I cobbled together a new bookshelf. A librarian can never have too many bookshelves, just like woodworker can never have too many clamps, right? Or perhaps, as Roger Deakin once wrote, “Books are like seeds: they come to life when you read them, and grow spines and leaves. I need trees around me as I need books around me, so building bookshelves is something like planting trees.”
It was an enjoyable project. I made it from scraps leftover from the bed I made for my son this past winter. Sheltering in place added to the challenge because I had to make do with what I had at home or borrow from neighbors. No fancy joinery though – just screws and dowel plugs to make it look pretty. I guessed with the design along the way – not recommended! But I lucked out and have a sturdy bookcase that matches the design of my son’s bed. Another gift that he can take with him someday, along with all the books that I plan to add to these shelves.
Making dandelion wine. It’s not my favorite country wine, but it’s an annual process that I enjoy. Finding a good patch and picking the flowers. Making the wine with the kitchen windows open and the warm/cool breeze blowing in. Looking at the trees budding and the garden plants punching their way towards the blues skies.
And, of course, drinking it much later and remembering this spring day when like these flowers, I was soaking in that spring sun and grateful for its warmth. Dandelion wine is bittersweet. A little like life.
Getting a little wabi-sabi with a wagatabon. This is not the correct method to make one, but I wanted to play. Carving a dried hickory board.

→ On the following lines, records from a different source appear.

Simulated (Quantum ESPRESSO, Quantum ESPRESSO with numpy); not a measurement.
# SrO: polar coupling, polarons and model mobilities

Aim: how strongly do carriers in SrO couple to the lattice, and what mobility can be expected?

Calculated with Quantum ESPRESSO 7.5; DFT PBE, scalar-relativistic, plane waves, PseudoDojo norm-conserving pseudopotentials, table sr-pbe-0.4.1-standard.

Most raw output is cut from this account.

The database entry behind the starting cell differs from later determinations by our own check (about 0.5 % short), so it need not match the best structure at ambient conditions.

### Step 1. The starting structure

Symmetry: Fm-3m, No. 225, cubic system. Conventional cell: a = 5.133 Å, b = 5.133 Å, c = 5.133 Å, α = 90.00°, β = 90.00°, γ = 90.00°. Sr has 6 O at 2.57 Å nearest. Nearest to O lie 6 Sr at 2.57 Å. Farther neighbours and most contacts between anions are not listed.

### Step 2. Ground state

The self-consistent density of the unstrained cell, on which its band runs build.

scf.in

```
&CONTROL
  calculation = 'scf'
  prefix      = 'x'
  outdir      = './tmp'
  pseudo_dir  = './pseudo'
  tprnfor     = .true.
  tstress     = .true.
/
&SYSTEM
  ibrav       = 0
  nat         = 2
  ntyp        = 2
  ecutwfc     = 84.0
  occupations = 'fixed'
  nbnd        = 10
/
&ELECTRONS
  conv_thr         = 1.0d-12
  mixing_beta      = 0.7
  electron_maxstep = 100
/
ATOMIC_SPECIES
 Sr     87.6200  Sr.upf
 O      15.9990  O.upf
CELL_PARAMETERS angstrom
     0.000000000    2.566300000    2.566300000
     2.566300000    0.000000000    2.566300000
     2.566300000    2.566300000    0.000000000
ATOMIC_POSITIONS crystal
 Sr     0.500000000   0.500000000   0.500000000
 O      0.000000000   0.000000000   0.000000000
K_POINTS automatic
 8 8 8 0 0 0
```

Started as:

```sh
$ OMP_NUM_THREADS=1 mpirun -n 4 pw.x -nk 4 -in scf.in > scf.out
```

Recently, I traded some spoons for cups from Walter Reese. I just got two cups in the mail from him and love them. Perfect for summer bourbon sippin’. In addition to carving beautiful cups, he works the front line and helps his community as an ER RN. Thanks again, Walter!
Lilac has recently become one of my favorite woods to carve. The smell of it is so intoxicating – the scent reminds me of an exotic spice from a far-off unknown place, and while strong, it’s not overwhelming. I like it.
I got this wood from a neighbor. He was pruning his lilac, and I asked if he had any bigger branches. He gave me a gnarly old dried out one. I was hesitant to take it. But I did because I was curious. I soaked it in a bucket of water out in the garden for a week to see if that might revive it a bit. It did! And it’s been a joy to carve. Just goes to show that you never know what might lie under the surface of things.
Just brewed my first batch of burdock and dandelion root beer. It tastes good too!